HATEOAS

HATEOAS, an abbreviation for Hypermedia as the Engine of Application State, is a constraint of the REST application architecture that distinguishes it from most other network application architectures. The principle is that a client interacts with a network application entirely through hypermedia provided dynamically by application servers. A REST client needs no prior knowledge about how to interact with any particular application or server beyond a generic understanding of hypermedia. Contrast this with e.g. a service-oriented architecture (SOA), where clients and servers interact through a fixed interface shared through documentation or an interface description language (IDL).

The HATEOAS constraint serves to decouple client and server in a way that allows the server to evolve functionality independently.

Details

A REST client enters a REST application through a simple fixed URL. All future actions the client may take are discovered within resource representations returned from the server. The media types used for these representations, and the link relations they may contain, are standardized. The client transitions through application states by selecting from the links within a representation or by manipulating the representation in other ways afforded by its media type. In this way, RESTful interaction is driven by hypermedia, rather than out-of-band information.[1]

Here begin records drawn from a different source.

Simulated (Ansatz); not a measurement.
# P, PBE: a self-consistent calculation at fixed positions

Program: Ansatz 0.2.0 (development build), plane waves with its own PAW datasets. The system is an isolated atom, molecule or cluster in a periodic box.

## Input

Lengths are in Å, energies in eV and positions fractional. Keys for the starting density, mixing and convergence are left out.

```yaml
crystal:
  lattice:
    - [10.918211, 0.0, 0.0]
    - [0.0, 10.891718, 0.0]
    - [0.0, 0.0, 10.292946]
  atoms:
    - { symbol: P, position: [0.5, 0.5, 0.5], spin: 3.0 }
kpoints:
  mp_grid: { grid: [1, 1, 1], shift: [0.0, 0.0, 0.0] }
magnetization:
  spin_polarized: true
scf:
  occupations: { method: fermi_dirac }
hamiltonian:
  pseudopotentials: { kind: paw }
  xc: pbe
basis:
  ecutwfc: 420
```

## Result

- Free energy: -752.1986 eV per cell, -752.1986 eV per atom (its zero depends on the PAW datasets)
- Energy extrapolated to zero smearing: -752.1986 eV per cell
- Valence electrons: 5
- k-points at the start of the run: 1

A client does not need to understand every media type and communication mechanism offered by the server and this understanding may be improved on the fly through "code-on-demand" provided to the client by the server.[2]

Origins

The HATEOAS constraint is an essential part of the "uniform interface" feature of REST, as defined in Roy Fielding's doctoral dissertation.[2] Fielding has further described the concept on his blog.[1]

The purpose of some of the strictness of this and other REST constraints, Fielding explains, is "software design on the scale of decades: every detail is intended to promote software longevity and independent evolution. Many of the constraints are directly opposed to short-term efficiency. Unfortunately, people are fairly good at short-term design, and usually awful at long-term design."[1]